Section 229 of Title 8 is amended by striking out said section and inserting in lieu thereof the following:

§ 229. Waiver of Notice

Whenever notice is required to be given under any provision of this chapter or of the certificate of incorporation or by-laws, a written waiver thereof, signed by the person entitled to notice, whether before or after the time stated therein, shall be deemed equivalent to notice. Attendance of a person at a meeting shall constitute a waiver of notice of such meeting, except when the person attends a meeting for the express purpose of objecting, at the beginning of the meeting, to the transaction of any business because the meeting is not lawfully called or convened. Neither the business to be transacted at, nor the purpose of, any regular or special meeting of the stockholders, directors, or members of a committee of directors need be specified in any written waiver of notice unless so required by the certificate of incorporation or the by-laws.

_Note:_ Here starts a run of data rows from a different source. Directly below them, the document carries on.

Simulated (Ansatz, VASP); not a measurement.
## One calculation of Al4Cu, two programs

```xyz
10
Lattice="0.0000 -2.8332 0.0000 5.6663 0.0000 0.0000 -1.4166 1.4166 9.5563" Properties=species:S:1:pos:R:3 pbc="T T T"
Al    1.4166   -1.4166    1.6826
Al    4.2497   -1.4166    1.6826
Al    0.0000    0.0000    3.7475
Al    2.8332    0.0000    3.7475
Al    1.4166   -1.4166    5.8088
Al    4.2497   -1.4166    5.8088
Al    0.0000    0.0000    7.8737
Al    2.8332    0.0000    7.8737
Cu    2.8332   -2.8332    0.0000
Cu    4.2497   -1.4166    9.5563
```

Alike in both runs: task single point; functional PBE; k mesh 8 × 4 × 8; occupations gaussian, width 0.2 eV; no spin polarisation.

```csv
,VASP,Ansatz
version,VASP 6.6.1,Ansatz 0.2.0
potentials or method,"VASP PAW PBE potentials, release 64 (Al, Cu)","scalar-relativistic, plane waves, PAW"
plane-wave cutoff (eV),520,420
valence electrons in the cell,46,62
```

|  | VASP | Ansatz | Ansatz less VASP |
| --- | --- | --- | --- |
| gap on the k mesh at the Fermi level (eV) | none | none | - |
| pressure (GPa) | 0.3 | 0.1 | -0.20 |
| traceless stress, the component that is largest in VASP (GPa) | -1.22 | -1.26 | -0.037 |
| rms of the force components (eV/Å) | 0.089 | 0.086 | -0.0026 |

Section 242 of Title 8 is amended by striking out all of subsections (b) and (c) and inserting in lieu thereof the following:

(b) Whenever an amendment effects any change in the issued shares of the corporation, the aggregate amount of capital represented by all issued shares immediately after the amendment shall not be less than the aggregate amount of capital represented by all issued shares immediately before the amendment and the certificate of amendment shall state that the capital of the corporation will not be reduced under or by reason of the amendment.

Section 242 of Title 8 is amended by changing the designation of subsection (d) to subsection (c).

Section 242 of Title 8 is amended by striking out the fourth and fifth sentences of paragraph (1) of old subsection (d) and inserting in lieu thereof the following:

At the meeting a vote of the stockholders entitled to vote thereon shall be taken for and against the proposed amendment. If a majority of the outstanding stock entitled to vote thereon, and a majority of the outstanding stock of each class entitled to vote thereon as a class has been voted in favor of the amendment, a certificate setting forth the amendment and certifying that such amendment has been duly adopted in accordance with the provisions of this section shall be executed, acknowledged, filed, and recorded, and shall become effective in accordance with section 103 of this title.

Section 242 of Title 8 is amended by striking out all of paragraph (2) of old subsection (d) and inserting in lieu thereof the following:

(2) The holders of the outstanding shares of a class shall be entitled to vote as a class upon a proposed amendment, whether or not entitled to vote thereon by the provisions of the certificate of incorporation, if the amendment would increase or decrease the aggregate number of authorized shares of such class, increase or decrease the par value of the shares of such class, or alter or change the powers, preferences or special rights of the shares of such class so as to affect them adversely. If any proposed amendment would alter or change the powers, preferences, or special rights of one or more series of any class so as to affect them adversely, but shall not so affect the entire class, then only the shares of the series so affected by the amendment shall be considered a separate class for the purposes of this paragraph. The number of authorized shares of any such class or classes of stock may be increased or decreased by the affirmative vote of the holders of a majority of the stock of the corporation entitled to vote, if so provided in the original certificate of incorporation or in any amendment thereto which created such class or classes of stock or in any amendment thereto which was authorized by a resolution or resolutions adopted by the affirmative vote of the holders of a majority of such class or classes of stock.

Section 243, Title 8, Delaware Code, is amended by striking the words, "preferred or special", as they appear in the catch line of Section 243 and as they appear in subsections (c) and (e) of said section.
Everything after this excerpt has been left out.